Wednesday, September 13, 2006

Dancing With The Stars!

The new season of Dancing With The Stars premiered tonight, and it was, as Eric Cartman would say, hella sweet. I had only watched snippets of earlier seasons, so I am basically new to the whole phenomenon. Now I can't believe I missed out on all the fun. Let me give you the rundown, if for some strange reason you opted not to glue yourself to the TV for two straight hours.

Joey Lawrence: Whoa! I admire Joey, first, for re-embracing his friendlier first name, and also for staying in shape when so many faded child stars have become bloated and gross from years of partying and drug use. The Daddy Warbucks head was a little distracting, but his dance moves reclaimed my attention. The man can still dance, people.

Tucker Carlson: I hate to speak ill of my imaginary boyfriend (I like the bow ties, not the political worldview), but Tucker deserved the bottom spot for his phoned-in performance. He spent the first 20 seconds or so of his number sitting in a chair! I'm not buying it. Also, the open-buttoned shirt made him look too much like a guy getting married on the beach in the Caribbean somewhere. He looked careless, not dapper. And dapper is the name of the game.

Sara Evans: A great singer, but a blah dancer. Sara Evans looked gorgeous as usual, but was slow and dull on the floor with her partner, Tony. Another contestant likely to go home early.

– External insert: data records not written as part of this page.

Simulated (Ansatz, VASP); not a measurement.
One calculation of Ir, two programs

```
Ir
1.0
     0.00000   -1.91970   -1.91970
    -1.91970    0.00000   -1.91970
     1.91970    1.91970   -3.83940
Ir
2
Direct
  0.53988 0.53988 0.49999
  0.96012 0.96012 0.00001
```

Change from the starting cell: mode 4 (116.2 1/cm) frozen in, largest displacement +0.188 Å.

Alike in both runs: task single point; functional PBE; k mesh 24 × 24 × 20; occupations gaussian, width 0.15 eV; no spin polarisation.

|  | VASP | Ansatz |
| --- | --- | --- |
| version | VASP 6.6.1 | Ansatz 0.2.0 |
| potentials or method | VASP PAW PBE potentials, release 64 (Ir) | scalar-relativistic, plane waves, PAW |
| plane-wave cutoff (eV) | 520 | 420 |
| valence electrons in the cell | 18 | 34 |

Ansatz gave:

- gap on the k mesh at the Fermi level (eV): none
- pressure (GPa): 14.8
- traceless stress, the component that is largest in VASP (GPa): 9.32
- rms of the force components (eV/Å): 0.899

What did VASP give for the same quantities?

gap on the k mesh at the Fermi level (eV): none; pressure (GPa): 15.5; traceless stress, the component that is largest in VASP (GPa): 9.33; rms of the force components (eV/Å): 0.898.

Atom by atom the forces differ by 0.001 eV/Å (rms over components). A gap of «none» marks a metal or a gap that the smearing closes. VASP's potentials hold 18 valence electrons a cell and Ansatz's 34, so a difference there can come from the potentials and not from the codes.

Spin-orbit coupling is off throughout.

Monique Coleman: I was going to call Monique a kid, but apparently she's only a few months younger than I am. So why was she in High School Musical? Were they going for that Luke Perry effect, or did she play a student-teacher or something? Anyway, she won't last long. Her dancing was OK, but I doubt that her younger fanbase wanted to sit through the entire episode tonight.

Willa Ford: Just call her Stacy Keibler, Jr., because Willa is the new resident hottie on the show. I hate to admit it, but she's flawless, and I loved her updo. Her love-hate relationship with partner Maksim will certainly make for a good backstory. Those two would make a dyanmite soap opera couple: they are both hot and into themselves, plus sparks fly between them on the dance floor.

Emmitt Smith: Tucker is officially dumped, and Emmitt Smith is my new crush. The man is very stylish and an incredible dancer. You could tell that he worked hard in practices, but wanted to have fun with his performance. He was very smooth, and he did some sort of hip-hop move (I thought it was The Worm, but apprently it's something else) that was hilarious. When host Tom Bergeron mentioned that a staff member said it was like watching her Teddy Bear dance, I laughed. That's exactly the kind of thing I would say. Smith had better stick around for a while.

Mario Lopez: Let me begin by stating how passionately I hate A.C. Slater. The man is a sleazy cheater. That said, he's a pretty amazing dancer, although I suspect he's a ringer. The tight pants and pelvic thrusts did not help his case, either. Even the slightest hint of pelvic movement in dance makes me really uncomfortable; I would easily trade places with an adolescent girl in Sex Ed class than have to witness another pelvic thrust. It was pretty funny when Judge Bruno called him Super Mario and asked if he had extra batteries in his pants. What a pickup line!!

Shanna Moakler: Her fascinating divorce drama and her Lifetime-esque desire to prove herself were overshadowed by her lame dancing and eye makeup. That's funny: eye shadow literally overshadows something. Ha!

Harry Hamlin: MMMM. Aaron Echolls, as hot as ever. It's too bad he can't talk while dancing, because that voice would make a wolverine purr. Unfortunately, the man is more sex appeal than technical proficiency, and he was ravaged by the judges. Please keep him around, for the sake of eye candy. Joey Lawrence's bald head is just too much.

Vivica A. Fox: I thought it was lame of Samantha Harris to make such of a point of Vivica being the oldest female contestant, but Vivica showed them all. Her performance was fun and sexy, and she seemed truly moved to win the judges' approval.

Jerry Springer: This guy has some kind of Bill Clinton spell over the masses. He hosts a terrible talk show, but is irresistibly charming and funny. I thought it was adorable that he did the show so he could dance at his daughter's wedding, and the banter between Jerry and his partner was disarming. Alas, Jerry is more of a crowd favorite than a Judges' pet. And was he wearing a sash?

Tomorrow--the results show. Not to mention the one and only Tom Jones! I'm so there.